"Your room as your browser" is the motto of a project led by Philips Research:
Philips has developed a common language for describing experiences within an Ambient Intelligence environment: Physical Markup Language (PML). (...) An Ambient Intelligence system can interpret a description in PML in such a way that the devices in its network can jointly use their individual capabilities to render that experience at a given location.In effect, your whole room becomes a 'browser' that brings the experience to life. For example, PML-enabled lights add to the experience by getting brighter or dimmer, or changing colour. A PML-enabled hi-fi provides an appropriate soundscape. Almost any device can be PML-enabled: the possibilities are only limited by the imaginations of their manufacturers. Suppose a room is rendering an experience described as 'warm and sunny': the lights, the TV, the central heating, the electronically controlled blinds and (a little further into the future) even the ceiling, walls and floor coverings could all contribute to creating it.

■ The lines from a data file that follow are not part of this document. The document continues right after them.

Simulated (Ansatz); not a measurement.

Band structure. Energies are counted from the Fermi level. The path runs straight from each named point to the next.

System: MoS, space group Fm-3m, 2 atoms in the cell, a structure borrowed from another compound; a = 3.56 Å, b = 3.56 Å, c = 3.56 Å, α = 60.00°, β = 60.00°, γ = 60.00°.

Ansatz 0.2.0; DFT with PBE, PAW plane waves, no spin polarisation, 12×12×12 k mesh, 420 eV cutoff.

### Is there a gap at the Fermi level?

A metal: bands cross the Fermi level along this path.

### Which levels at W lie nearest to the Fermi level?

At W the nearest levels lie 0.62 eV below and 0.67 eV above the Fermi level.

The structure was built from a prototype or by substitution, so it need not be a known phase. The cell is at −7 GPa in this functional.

The example they give is the following:
Ambient Intelligence, with its network of cooperating devices, offers the promise of providing us with exciting new experiences in the home. Suppose, for instance, that while you are reading a book or watching a movie the whole room around you begins to reflect the imaginary scene?
Why do I blog this? It's very close to their ambx idea (which is actually a spin-off from Philips): amBX-enabled games will provide gamers with the ability to use light, colour, sound, heat and even airflow in the real world during gameplay.
Would it be possible to connect this to Wil's taxonomy of his room?